Doing some more research, npm Enterprise is the same codebase as npmjs.com and supports a variety of configurations so that one instance can be both a proxy cache and a private registry host.

The npm CLI can then be configured to either support installing ALL packages from a private registry or to only install private packages from the private registry and continue to use npmjs.com for public packages.

Installing all packages from the private registry is done by setting the private registry as the default registry that the npm CLI looks in.

For only installing private packages from the private registry, you log in with a registry and a scope, which tells the npm CLI to look in that registry for packages in that scope, and also that all packages in that scope should be published to that registry:

npm login --registry=http://myreg.mycompany.com:8080 --scope=@myco

This creates a token that gets stored in an .npmrc file like:

@myco:registry=http://myreg.mycompany.com:8080
//myreg.mycompany.com:8080/:_authToken=[token]

Rather than having HTTP Basic Auth in urls like Rubygems, everything with npm looks token based. So you can generate a token for travis and store that in an env var, for example.

Notable is that each time on each machine that you run npm login, a new token gets generated and saved in the registry so that you can later revoke a subset of the tokens.

The npm CLI treats scoped packages as private by default, so you cannot accidentally publish a scoped package to the public registry unless you have access to that scope in the public registry.

The npm CLI has a bunch of relevant options, such as always-auth, which forces npm to always require authentication when accessing the registry, even for GET requests; auth-type, which specifies what authentication strategy to use; settings involving where to look for SSL certs.

carols10cents commented 7 years ago

https://github.com/rust-lang/cargo/issues/3365 is related to this, potentially.

carols10cents commented 7 years ago

From twitter: npm is now agnostic about which registry you used to generate the package-lock.json:

Kixunil commented 7 years ago

I'd like to describe how the code is managed in the company I work for, so we could find a solution to cover our use case.

We have global git server which serves repositories. There is a special repository for shared code that is visible to everyone. If someone pushes a breaking change, all builds break. (No semver :( )

I guess having a special server like crates.io wouldn't be possible. I'd love to have benefits of semver and cargo using our repository directly.
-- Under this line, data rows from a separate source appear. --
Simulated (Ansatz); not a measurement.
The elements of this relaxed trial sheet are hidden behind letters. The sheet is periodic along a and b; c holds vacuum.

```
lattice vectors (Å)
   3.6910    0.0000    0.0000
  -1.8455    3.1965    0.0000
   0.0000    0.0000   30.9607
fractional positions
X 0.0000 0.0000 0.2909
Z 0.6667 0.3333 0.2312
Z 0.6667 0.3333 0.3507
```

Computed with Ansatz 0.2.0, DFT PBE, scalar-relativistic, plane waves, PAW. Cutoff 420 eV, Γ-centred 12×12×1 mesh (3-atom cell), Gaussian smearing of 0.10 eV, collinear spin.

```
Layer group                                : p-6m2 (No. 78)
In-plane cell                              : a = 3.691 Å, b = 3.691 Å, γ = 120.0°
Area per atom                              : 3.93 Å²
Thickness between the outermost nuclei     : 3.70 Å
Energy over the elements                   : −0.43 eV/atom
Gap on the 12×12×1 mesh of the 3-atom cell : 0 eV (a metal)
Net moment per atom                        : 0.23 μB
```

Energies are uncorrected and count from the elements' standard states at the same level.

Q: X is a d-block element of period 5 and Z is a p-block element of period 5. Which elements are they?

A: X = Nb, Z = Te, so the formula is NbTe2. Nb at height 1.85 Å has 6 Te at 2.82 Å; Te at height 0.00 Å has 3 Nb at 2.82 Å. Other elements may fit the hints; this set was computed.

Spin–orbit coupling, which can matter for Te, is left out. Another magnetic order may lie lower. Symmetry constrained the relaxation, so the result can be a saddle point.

What I envision is that when I do breaking change and bump the version, no compilation would break and then I could update projects to new APIs when appropriate.

Also, I should mention that I use crates from crates.io too and I need local registry too.

Anyone has different problems or see some obvious solution how to approach this?

carols10cents commented 7 years ago

Closing this because https://github.com/rust-lang/rfcs/pull/2141 has been accepted and there's now a tracking issue at https://github.com/rust-lang/rust/issues/44931, which replaces this issue.